Classical Judaism, in a process that began before and continued beyond the Greco-Roman period, came to possess not one but several sets of authoritative writings. The Tanakh, a heterogeneous corpus of narrative, law, prophecy, hymnody, lament, wisdom, love lyrics, and comedy, often referred to today as the Hebrew Bible, is the primal Jewish canon. The textualization of components of its components dates in large part to the 8th-6th cent. BCE, at which time prior text constituted legal, narrative, parenetic, didactic, and liturgical precedent to be reframed and recast and subverted by subsequent textual contributions to a series of heterogeneous rolling corpora. In the early period, the existence of authoritative text set in motion an open process. As Bernard Levinson has remarked, if the text as canon is understood in light of its inner compositional dynamic, “[i]t invites innovation, it challenges piety, it questions priority, it sanctifies subversion, it warrants difference, and it embeds critique” (“The Canon as Sponsor of Innovation,” in Legal Revision and Religious Renewal in Ancient Israel [Cambridge: Cambridge University Press, 2008] 89-94; 94). To be sure, one might equally remark that it invites preservation, it promotes piety, it revitalizes precedent, it sanctifies "inveramento" or radicalization, it warrants systemization, it embeds coherence. The inner dynamic of the history of composition of biblical literature is omnidirectional.

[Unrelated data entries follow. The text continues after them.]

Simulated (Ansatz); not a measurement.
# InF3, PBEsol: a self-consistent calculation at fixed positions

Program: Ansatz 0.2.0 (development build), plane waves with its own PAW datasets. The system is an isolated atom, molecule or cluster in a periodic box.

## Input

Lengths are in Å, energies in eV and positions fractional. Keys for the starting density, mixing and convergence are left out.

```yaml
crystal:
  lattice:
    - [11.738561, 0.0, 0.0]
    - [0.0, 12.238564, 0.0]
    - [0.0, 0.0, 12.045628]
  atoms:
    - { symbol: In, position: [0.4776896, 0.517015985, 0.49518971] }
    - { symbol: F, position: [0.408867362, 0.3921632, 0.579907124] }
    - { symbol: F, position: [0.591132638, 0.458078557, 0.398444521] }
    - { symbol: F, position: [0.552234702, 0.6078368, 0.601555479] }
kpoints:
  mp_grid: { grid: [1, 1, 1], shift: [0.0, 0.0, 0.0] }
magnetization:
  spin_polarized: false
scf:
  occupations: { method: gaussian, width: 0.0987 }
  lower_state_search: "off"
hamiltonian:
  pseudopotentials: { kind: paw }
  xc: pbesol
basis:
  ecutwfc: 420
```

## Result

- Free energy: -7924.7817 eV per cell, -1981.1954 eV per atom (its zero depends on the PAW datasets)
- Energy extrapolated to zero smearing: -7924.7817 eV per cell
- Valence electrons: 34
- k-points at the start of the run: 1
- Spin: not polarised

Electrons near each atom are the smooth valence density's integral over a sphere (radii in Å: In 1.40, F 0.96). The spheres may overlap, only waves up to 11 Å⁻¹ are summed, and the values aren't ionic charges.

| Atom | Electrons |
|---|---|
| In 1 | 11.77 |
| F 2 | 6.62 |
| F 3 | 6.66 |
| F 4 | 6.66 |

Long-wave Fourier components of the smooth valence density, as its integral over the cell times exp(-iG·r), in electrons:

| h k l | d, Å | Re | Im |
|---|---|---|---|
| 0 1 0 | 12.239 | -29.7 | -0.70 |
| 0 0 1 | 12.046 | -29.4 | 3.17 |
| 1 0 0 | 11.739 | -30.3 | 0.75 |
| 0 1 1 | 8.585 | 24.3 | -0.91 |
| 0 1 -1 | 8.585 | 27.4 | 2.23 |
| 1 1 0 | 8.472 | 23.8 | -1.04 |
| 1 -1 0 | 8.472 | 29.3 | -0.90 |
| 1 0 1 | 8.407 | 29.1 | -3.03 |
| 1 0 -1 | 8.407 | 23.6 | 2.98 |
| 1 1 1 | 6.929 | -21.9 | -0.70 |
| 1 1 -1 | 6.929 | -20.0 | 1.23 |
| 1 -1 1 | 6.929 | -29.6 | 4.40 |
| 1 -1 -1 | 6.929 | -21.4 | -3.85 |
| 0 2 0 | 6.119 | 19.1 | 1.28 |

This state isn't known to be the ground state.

The Hebrew Bible in the developed sense of a corpus that served at one and the same time as a compendium of authoritative law in need of interpretation; an anthology of divine promises and sanctions under whose shadow Israel, the polity of reference the anthology calls into existence, was to forever live; a storyline in which Israel has pride of place; and a collection of songs, laments, and prayers of permanent value, dates to the late Persian or early Hellenistic period, with additions and revisions not always agreed on by all made through 100 ce and beyond.
Next to attain canonical status was the Mishnah (c. 200 ce), a collection of tractates meant to preserve tradition and aid in the regulation of Jewish life. Supplementation and commentary thereto collected in the Talmudim (Talmud Yerushalmi [c. 400 ce]; Talmud Bavli [c. 500 ce]) also became canonical. In a looser sense, the same applies to commentary on the Tanakh collected in the various Midrashim (redacted collections from c. 200 – 800 ce).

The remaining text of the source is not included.